Lace Overlay Sweetheart – Patterning and WIP1
This week’s primary project is a gored sweetheart overbust corset that will have a satin cover with lace overlay. The construction method will involve fully boning and preparing the core before adding the cover, so the boning channels will not be visible when it is finished. The customer has graciously allowed me to use her mock-up photos to illustrate this blog.
Shaping of the pattern is entirely modern, but intended to emulate the short-waist, hourglass proportions, and smooth bust curves of the mid Victorian ideal figure. The first mock-up version of the pattern is made to the customer’s natural proportions, with the bust starting at the underbust. The shaping of the gores gave it a very cupped appearance, and they were too small proportionally to look quite right. When the side of a gore is straighter than the curve it is being sewn to, it will turn outward from the body. There was some confusion on my part regarding the ideal shaping, so this gore shape was not what was needed in this case.
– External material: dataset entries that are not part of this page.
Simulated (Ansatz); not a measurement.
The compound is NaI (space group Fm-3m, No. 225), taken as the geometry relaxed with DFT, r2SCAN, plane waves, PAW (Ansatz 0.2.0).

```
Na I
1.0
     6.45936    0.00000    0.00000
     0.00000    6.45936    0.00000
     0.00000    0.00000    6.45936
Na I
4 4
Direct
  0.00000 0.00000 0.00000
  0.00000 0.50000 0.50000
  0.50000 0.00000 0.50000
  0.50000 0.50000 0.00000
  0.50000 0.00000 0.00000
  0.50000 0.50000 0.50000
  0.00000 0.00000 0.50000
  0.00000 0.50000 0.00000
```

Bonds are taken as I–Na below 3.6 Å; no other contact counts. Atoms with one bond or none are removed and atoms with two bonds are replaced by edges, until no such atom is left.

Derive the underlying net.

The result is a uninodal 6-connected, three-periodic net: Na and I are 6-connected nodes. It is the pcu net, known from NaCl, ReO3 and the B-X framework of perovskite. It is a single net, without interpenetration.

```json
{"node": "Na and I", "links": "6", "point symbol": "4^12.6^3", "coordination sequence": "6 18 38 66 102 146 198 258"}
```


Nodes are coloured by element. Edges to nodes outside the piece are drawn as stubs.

She had wanted extra gap in the back, but it ended up being a bit more gap visually than I had expected.
Otherwise, the only serious change I wanted to address was the pinching at the back of her armpit, which I thought was a result of the upward lift on the back two panels.
Armed with a clearer understanding of what she was looking for in her first corset, I made major alterations to the bust gores. I dropped the start point, and created a gentler slope up to the fullness of the bust. I also made the front significantly higher. In the pattern below, you can see that I left panels 4 and 5 separate, but extended the gore to cross both of them. Trust me, unless you are very comfortable with gores you DO NOT want to do this. It make smoothing the body shape extremely problematic, and you are more likely than not going to create a headache for yourself. On the mock-up photos, you can see a slight bulge at the intersection of the top of the Panel 4-5 seam and the gore. The flash from the camera makes it a little difficult to see, but it’s there. I didn’t realize that was going to happen until I had the mock-up assembled (which is a single-layer coutil garment), and I didn’t want to re-make the whole thing, so I figured out how to eliminate the bulge and sent the mock-up as-is. You can see the differences in the shaping between the mock-up pattern and the final pattern.
I evenly widened a couple of the back panels to shrink the gap in the back to a normal 3″.
To help achieve a more hourglass proportion, I added 1/2″ evenly around the entire bottom of the pattern in the hopes that it would not make the corset too long for comfort.
I evened the height of the back most panels with the armpit, and added a tiny bit of width to the right top of Panel 3 to try and eliminate the pinching under the armpit.
The bust was the correct fullness, but didn’t curve in quite sharply enough at the top. It needed more room under the armpit, and more room still in the back to eliminate all the muffin-top. The extra 1/2″ on the bottom combined with the lower apparent underbust created a much more balanced hourglass shape.
The final pattern has a bit more curve at the top of Bust Gore A, less curve out along the Panel 4-5 seam, and adds more width to the top of almost every panel. I also removed 1/4″ of width from Panel 1, to let the gap out to 3.5″.
This is the corset at it currently sits on my sewing machine table. Both halves of the core are nearly complete. Unlike with the quilted gore corset demo, the gores are added in sequence with the vertical panels, and all are stitched in as with the two-layer coutil corset tutorial. One half is photographed with the inside up, and other is the outside up.
Next steps will be to add waist tape, finish sewing each half into a continuous loop, insert the busk, and bone them.